Mailing List CyrTeX-en@vsu.ru Message #59
From: Laurent Siebenmann <lcs@topo.math.u-psud.fr>
Sender: <vvv@video.uic.vsu.ru>
Subject: Re: ASCII-Cyrillic
Date: 01 Sep 2000 10:15:38 +0400
To: <CyrTeX-en@vsu.ru>
Dear Barbara,

     You write:

  << i was constrained to use the mathematical reviews
transliteration, with two distinct outputs
required... >>

     Being no longer constrained since TeX 3 of 1989
is the basic incentive to devise a more comfortable
scheme.  But I was slow to start and slower to
conclude that the problem should be addressed in a
manner that makes it useful beyond TeX.  Students of
Russian are often hampered by the lack of a Russian
keyboard. And visitors from Russia to the West find
themselves in the same embarrassment.

     These are substantial populations of casual
users that could be served by ASCII-Cyrillic syntax.
I fear that if one intersects this population with
avid users of TeX for mathematics, then the target
population falls dangerously close to zero.

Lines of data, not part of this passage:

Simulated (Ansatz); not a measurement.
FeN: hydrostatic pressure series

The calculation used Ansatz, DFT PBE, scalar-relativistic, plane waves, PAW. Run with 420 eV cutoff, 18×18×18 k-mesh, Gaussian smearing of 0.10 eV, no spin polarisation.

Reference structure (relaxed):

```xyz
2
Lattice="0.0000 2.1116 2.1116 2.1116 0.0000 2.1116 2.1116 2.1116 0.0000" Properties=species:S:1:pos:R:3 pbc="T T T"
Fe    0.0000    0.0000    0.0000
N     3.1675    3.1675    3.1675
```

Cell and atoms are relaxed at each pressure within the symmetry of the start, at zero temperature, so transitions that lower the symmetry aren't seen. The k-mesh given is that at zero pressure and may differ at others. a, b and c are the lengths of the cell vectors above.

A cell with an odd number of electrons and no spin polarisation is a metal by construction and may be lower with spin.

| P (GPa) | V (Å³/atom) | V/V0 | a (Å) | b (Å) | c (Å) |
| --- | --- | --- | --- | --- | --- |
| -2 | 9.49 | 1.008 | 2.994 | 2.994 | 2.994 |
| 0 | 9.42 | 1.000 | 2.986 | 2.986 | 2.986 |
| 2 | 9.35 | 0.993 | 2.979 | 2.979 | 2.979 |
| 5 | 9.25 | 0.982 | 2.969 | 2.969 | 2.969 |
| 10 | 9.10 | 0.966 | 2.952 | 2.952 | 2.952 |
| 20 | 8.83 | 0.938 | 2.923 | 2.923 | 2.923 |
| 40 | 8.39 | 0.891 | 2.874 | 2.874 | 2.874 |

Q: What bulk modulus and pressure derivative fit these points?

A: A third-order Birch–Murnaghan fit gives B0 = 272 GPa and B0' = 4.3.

     Probably that means that one should code my
conversions not just as TeX scripts, but as CGI
scripts available on the net, as Java, as perl,
as emacs-lisp, ...

<< most people ... are not aware of the \cydot
command that is required to separate the two distinct
letters "t.s" as opposed to the single letter "ts".>>

This is a basic sticking point in the use of
ligatures to reach exotic letters like "ts". Could
anyone explain with what systematic syntax Omega
proposes to resolve this sticking point -- and in
great generality?

<<..there is an alternate input encoding for wncy*,
with some letters consisting of a letter plus a
digit...>>

Interesting.  Could we have a simplest example?

<< if cyrillic fonts are needed for publication in
russian or other slavic languages (or even in
non-slavic languages represented in cyrillic), there
are now much better alternatives -- created by
specialists who speak and use those languages daily
-- and i advise that these new fonts and encodings be
used instead of the quite limited wncy*. >>

I am sure we all agree. ASCII-Cyrillic was devised to
let me use these perfected 8-bit systems even when
hampered by lack of a Russian keyboard.